While compensation for CEOs in L.A. is down year over year, total pay for the top executives at S&P 500 companies is at a five-year high, according to a national pay analysis.
The study, conducted by New York-based Mercer Inc., shows a 4.7% median rise in 2018 executive compensation at the companies examined.
“It’s a little larger than what we’ve seen in the last couple of years,” said Adam Bogucki, Mercer’s global director of executive compensation data, research and publications. Mercer is a subsidiary of Marsh & McLennan Cos. Inc.
Mercer’s analysis of compensation for chief executives found median pay was $12.1 million in 2018. Median 2018 revenue for these companies was $13.3 billion. The analysis is based on 100 companies in the S&P 500 that filed fiscal 2018 proxies by April 1. Mercer examined short-term incentives earned and long-term incentives granted.
Short-term incentives, also often referred to as annual incentives, are intended to compensate executives for achieving the company’s short-term business strategy based on meeting revenue or operating profit goals established by the board of directors.
In long-term incentive plans, the most common metrics are total shareholder return and stock price appreciation.
All components of chief executive pay increased year over year, according to the Mercer analysis. Both short-term incentives earned and long-term incentives granted grew 7.5% at the median in 2018, while base salaries increased 0.6% at the median.
Short-term incentive payouts continue to exceed targets; chief executive payouts reflected strong financial performance in 2018, with year-over-year median growth in revenue and earnings before taxes of roughly 10%, and median profit growth of almost 20%.
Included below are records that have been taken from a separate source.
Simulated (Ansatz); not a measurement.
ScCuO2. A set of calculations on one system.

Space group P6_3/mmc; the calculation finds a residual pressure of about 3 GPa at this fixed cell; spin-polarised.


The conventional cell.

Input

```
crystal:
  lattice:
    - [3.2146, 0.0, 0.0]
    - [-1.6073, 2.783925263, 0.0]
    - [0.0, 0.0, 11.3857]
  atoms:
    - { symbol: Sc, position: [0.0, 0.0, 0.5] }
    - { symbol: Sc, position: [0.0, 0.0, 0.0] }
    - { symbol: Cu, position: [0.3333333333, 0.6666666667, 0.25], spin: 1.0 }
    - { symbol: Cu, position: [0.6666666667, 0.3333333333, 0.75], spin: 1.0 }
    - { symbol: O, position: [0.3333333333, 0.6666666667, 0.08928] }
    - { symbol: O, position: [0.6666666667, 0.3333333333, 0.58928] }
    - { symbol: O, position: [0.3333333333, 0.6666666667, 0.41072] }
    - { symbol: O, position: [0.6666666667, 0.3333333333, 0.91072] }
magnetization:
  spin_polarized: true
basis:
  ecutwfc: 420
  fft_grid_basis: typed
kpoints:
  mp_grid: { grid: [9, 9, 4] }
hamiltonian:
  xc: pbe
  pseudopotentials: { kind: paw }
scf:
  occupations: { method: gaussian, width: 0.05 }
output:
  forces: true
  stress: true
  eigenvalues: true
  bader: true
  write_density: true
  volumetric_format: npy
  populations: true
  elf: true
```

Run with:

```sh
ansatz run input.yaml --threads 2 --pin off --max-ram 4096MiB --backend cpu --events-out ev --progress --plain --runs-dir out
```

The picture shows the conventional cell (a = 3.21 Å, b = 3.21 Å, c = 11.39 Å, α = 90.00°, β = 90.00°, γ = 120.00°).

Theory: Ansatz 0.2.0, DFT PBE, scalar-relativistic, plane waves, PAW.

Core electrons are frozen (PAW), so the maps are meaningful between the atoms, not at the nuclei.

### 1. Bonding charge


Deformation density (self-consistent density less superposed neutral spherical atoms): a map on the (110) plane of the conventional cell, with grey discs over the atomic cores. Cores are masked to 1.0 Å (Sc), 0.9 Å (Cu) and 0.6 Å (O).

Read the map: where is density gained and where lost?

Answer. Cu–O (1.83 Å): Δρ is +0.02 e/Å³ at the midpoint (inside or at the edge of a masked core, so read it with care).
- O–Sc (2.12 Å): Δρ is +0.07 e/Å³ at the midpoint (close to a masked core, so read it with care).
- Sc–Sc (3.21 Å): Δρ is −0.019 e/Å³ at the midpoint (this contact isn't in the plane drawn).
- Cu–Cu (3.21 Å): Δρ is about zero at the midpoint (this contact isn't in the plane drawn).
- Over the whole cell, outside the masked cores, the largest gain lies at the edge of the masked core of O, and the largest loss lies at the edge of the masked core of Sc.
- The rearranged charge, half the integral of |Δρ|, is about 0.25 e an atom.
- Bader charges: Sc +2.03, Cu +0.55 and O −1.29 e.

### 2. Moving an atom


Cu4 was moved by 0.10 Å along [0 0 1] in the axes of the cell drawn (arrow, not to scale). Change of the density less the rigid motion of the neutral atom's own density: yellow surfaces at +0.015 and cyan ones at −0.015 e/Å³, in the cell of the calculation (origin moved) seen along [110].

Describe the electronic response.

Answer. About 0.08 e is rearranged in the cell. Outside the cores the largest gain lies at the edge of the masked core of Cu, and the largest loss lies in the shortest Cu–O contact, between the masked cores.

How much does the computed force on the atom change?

The median 2018 short-term incentive payout was 12% of target — the highest in five years — at nearly $2.2 million, according to the Mercer analysis.
Median long-term incentive values granted to chief executives in 2018 were just over $8.4 million, reflecting a 7.5% median increase over the prior year.
With increases in long-term incentives generally outpacing those of base salary and short-term incentives in recent years, the average chief executive pay structure has shifted gradually toward more long-term incentives.